But, the question remains nonetheless. Why, now, do we hunt?
Some hunt for the meat. A good reason in itself; game meat is lean,
healthy, and free from additives; the process of obtaining it
provides exercise and time in the outdoors, away from work pressures
and the temptations of couches and televisions. The fruits of the
hunt, properly cared for, are welcomed on the most discriminating of
tables.
Some hunt for the camaraderie, another fine reason; for many of
these, the actual hunt is secondary to the outing with friends,
sharing the campfire with others of like mind and feeling. Another
good reason; it is in the enjoyment of fine companions that we grow
as social animals. The annual ritual of the mountain elk camp is a
vital part of the year for many.
But, there is frequently another reason. A reason that’s more
compelling, and at the same time harder to explain.
Henry David Thoreau, in the great classic Walden, wrote “Go fish and
hunt far and wide day by day -- farther and wider -- and rest thee
by many brooks and hearth-sides without misgiving. Remember thy
Creator in the days of thy youth. Rise free from care before the
dawn, and seek adventures. Let the noon find thee by other lakes,
and the night overtake thee everywhere at home. There are no larger
fields than these, no worthier games than may here be played.”

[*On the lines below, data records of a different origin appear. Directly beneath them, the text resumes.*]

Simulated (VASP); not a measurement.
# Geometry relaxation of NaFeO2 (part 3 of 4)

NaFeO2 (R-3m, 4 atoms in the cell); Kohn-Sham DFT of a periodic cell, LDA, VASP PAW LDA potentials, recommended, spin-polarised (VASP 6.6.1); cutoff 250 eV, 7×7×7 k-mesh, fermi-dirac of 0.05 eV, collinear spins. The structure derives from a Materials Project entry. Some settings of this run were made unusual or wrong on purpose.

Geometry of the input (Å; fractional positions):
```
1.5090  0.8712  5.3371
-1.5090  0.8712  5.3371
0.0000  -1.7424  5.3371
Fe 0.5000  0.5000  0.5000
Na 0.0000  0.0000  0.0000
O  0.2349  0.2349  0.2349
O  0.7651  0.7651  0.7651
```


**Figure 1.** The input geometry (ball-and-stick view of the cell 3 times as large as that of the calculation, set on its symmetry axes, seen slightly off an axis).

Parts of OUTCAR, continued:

Thoreau spoke for many hunters in those words, hunters who hunt not
solely for the meat, or for the company, but for the ageless,
timeless experience of the hunt itself.
For it’s true that for some of us the hunt is an answer in itself.
It’s enough to awake hours before the dawn, and to know the utter
silence of a late autumn morning. To hear the crunch of snow under
your boots as you begin the hike into the distant, silent mountains.
To smell the pines along the trail, and see the silent sentinel
spruces on the ridges, barely glimpsed in the pre-dawn dark. It’s
enough to sit, shivering, at that best spot on the top rim of a
remote basin, watching the east grow bright, waiting for the first
rays of warm sunshine to break though the trees and drive away the
bitter cold of night.
But those moments, treasured as they are, pale before the ultimate
goal of the hunt. It’s a part of the hunter’s soul, to carry the
knowledge that somewhere, out among the pines, in the dark timber or
the frost-covered meadows, a bull awaits, and the chance of the day
may bring him within your awareness. The snap of a branch, the
ghosting shape of antlers through the aspens, the sudden ringing
bugle of a bull elk, as he appears, suddenly, where no bull was a
moment before. His breath plumes out in the cold as he screams his
challenge, and your hands and will freeze momentarily in awe of his
magnificence.
It’s enough to know that the day may bring the chance of a stalk,
through the darkness under the trees, along the edges of the golden
grasses of a meadow, creeping, creeping, under the streamside
willows, silently, slowly, ever closer, testing the wind, watching
underfoot for twigs, whispering a silent prayer to the forests and
fields to allow you to close the gap, to make the shot.
With luck, you’ll raise your rifle or draw your bow, and make your
shot. More often than not, though, the bull escapes, to play the
game of predator and prey another day, in another valley.
You can’t buy moments like that; you can’t find them on the
Internet, or at the movie theatre. When the alarm rings in the icy
cold of a pre-dawn tent at 9,000 feet, this type of hunter doesn’t
groan at the prospect of climbing out of the warm sleeping bag;
instead, the prospects of the day are enough incentive to brave the
cold, to pull on wool and leather, to step into the pitch-black
outdoors, under ice-chip stars. It is with pleasure and anticipation
that this hunter begins a day that will likely end back at the same
tent, in the freezing dark, hours after sunset, at the end of a long
hike out of the wild.
For hunting requires a level of participation unknown in any other
human venture – hunting requires a communion with the very primal
forces of Nature, taking life so that life may be. Hunting requires
a contact that the non-hunter can never know, a contact with life
itself. The hunter eschews supporting his or her life through a
middleman; knowing the cost of one’s diet, engenders respect for the
lives that must be taken to sustain one’s own life.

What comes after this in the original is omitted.